As your child heads off to college, you are probably experiencing many emotions.  That is only natural.  It means that you recognize the enormity of the step that your child is taking.  Remember how it felt when he headed to kindergarten, or got behind the wheel of the car for the first time?  In many ways, this new phase is similar.

It is important to remember that this is a new stage for you as well as for your student.  As the parent of a college freshman, your role is changing in significant ways.  We’re often so busy focusing on our student that we forget that this is a transition for us as well.

Your coaching role

If your student is going to be living away from home, you know that your home-life will be different – more food, less laundry, more quiet, fewer dirty dishes.  You’ll no longer be in the middle of it all with the action swirling around you.

So you now have a choice.  You can feel lost and useless, or you can embrace your new role – as coach.  Like any good coach, there comes a time to step back and observe the results of your hard work.

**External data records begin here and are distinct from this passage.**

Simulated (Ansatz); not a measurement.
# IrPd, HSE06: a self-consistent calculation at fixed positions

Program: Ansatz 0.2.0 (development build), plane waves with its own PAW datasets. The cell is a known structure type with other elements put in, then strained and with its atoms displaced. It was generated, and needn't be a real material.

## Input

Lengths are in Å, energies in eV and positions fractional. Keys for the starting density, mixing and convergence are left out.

No matter how important the “big game” is, the coach is on the sidelines.  No matter how much he may want to, the coach can’t play the game for the players.  But if the coach has done his work in the pre-season, during all of those long practice hours, the players know what to do on the field.  As a parent, we need to know that we’ve done our “pre-season” work.  We need to trust our student to get onto the field and play the game.

We also need to remember that the coach has a job to do on the sidelines of the game. The players need him there. The coach gives suggestions about plays, congratulates and supports, scolds, cajoles, and sometimes registers displeasure.  The coach is involved in the game, even though he’s not on the field.

And sometimes, the coach needs to take the player into the locker room and give him a talking to so the player will “shape up” and play the rest of the game differently.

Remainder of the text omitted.